I wanted to share some of the major steps in the construction of my 1560s Venetian gown.
First, here is my base bodice shape. This is my linen lining, and then I used cotton canvas as an interlining and velvet as the fashion fabric.
This is the bodice all put together. I did the ladder lacing by placing a reinforced strip of fabric covered in evenly spaced grommets just inside the opening on each side of the bodice. The bodice itself has flat steel bones at the front edges, which help to keep it so perfectly straight.
My sleeves! I did cutwork for the sleeves, as well as the bottom hem of the dress. I made a stencil and then traced it onto the fabric. The cuts were made with a regular pair of scissors.

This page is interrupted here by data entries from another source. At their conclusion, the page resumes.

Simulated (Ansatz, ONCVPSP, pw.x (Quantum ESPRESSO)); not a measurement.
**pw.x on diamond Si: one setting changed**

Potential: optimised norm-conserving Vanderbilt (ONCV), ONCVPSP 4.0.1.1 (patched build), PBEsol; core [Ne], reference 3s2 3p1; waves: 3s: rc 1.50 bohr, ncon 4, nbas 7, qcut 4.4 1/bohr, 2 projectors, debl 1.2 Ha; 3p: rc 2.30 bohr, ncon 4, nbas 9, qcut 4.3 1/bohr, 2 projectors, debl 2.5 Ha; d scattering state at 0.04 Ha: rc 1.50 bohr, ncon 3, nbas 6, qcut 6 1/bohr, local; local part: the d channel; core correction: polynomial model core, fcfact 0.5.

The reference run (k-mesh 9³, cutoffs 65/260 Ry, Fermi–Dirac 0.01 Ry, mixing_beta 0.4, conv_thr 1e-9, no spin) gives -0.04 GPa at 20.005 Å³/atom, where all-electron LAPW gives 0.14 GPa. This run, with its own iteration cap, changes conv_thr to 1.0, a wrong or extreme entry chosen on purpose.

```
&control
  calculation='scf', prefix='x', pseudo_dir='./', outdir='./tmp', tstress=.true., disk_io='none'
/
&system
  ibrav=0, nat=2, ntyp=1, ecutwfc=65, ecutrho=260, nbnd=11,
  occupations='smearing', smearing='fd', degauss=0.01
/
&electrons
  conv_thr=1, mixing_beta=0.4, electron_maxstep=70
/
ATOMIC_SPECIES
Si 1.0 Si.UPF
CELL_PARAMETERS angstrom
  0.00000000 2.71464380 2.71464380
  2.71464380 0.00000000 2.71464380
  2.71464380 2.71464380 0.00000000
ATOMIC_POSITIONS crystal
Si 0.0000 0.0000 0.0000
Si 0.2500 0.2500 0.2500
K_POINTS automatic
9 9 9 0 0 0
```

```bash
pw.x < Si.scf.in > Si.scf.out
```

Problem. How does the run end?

The sleeves attach to the bodice with ribbon ties. I also edged the sleeves with Venetian lace. Here, I've also added a front insert, which covers my corset. There is some debate on whether the corset goes under or over the chemise, but in every other period I've researched, the corset is always over the chemise. It's more practical that way, and I don't see why it should be any different here. Plus, there are some images that show partlets going all the way down to waist level, perhaps covering the corset. Who knows, maybe they did it both ways.
And the full gown! I made a partlet out of Venetian lace. The skirt is cartridge pleated by the traditional method. I tried a shortcut that I do for knife pleats but found that the traditional method was faster. Maybe I've just cartridge pleated so many skirts that it's not so bad anymore!